Mayor Bill Haslam announced today that Jason Woodle has agreed to become the first Neighborhood Coordinator for the city's new Office of Neighborhoods.
The creation of the new position of neighborhood coordinator stems from recommendations made earlier this year by the Mayor's Neighborhood Task Force. The 15-member body, appointed by Mayor Haslam in 2006, was charged with developing ideas how the city could be more responsive to its neighborhoods.
The new office is part of the City of Knoxville's Community Development Division and Woodle will report to Madeline Rogero, director of Community Development.Woodle - who was most recently membership services coordinator for the University of Tennessee's radio station, WUOT-91.9 FM, and spent a month last summer teaching English in China - will begin work October 29.

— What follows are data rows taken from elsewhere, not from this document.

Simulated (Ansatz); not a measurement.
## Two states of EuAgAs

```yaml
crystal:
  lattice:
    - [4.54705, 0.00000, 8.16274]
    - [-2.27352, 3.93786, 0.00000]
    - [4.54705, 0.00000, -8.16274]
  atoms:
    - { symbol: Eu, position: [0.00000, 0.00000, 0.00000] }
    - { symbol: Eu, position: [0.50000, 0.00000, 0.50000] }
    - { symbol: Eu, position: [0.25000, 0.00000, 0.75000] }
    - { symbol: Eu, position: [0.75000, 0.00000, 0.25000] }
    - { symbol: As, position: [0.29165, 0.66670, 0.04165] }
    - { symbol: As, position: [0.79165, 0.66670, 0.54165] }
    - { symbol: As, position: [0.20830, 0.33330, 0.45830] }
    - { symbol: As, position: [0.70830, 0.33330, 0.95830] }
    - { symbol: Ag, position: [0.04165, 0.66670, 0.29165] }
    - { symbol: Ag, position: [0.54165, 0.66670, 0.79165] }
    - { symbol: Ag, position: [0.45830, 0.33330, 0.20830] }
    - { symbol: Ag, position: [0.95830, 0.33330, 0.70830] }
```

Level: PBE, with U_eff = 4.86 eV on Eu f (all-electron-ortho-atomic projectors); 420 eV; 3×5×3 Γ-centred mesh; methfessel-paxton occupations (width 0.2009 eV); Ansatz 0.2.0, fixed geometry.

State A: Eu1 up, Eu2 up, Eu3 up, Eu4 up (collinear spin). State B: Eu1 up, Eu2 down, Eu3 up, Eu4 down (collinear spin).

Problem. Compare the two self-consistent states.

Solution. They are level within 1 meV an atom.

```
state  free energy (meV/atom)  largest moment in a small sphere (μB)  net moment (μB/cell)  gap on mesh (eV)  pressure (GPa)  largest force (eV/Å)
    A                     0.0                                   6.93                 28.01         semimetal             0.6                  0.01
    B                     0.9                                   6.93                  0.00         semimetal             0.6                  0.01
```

"Jason has a gift for working with different groups of people and we think that he will do a wonderful job in helping us to communicate and work better with our neighborhoods," Rogero said.
She said Woodle would increase the flow of information about the city's services, policies and resources to neighborhood organizations. At the same time he will be a liaison between the neighborhoods and relevant decision makers in city government.
Woodle, from Knoxville, graduated from Bearden High School before attending the University of Tennessee where he earned a degree in Religious Studies in 1999. He followed that with a master's degree in International Peace and Conflict Resolution from American University in Washington, D.C. in 2002.
He has also studied at La Sorbonne and L'Universite de Caen, both in France, and at Erasmus University, in the Netherlands. He has also served as a guest researcher and facilitator at the Training and Research Institute in Romania. In addition to his work in Knoxville Woodle has worked in the past for the Carnegie Endowment for International Peace; the Associated Press' Broadcast News Center in Washington, D.C. and he was an assistant program specialists for the City of Knoxville's Parks and Recreation Division from 1996-2000.Jason and his wife Emily live in the Oakwood Lincoln Park neighborhood where they are restoring a 108-year-old house. He is a member of the 2008 class of Leadership Knoxville and a board member and program chair of the Race Relations Center of East Tennessee.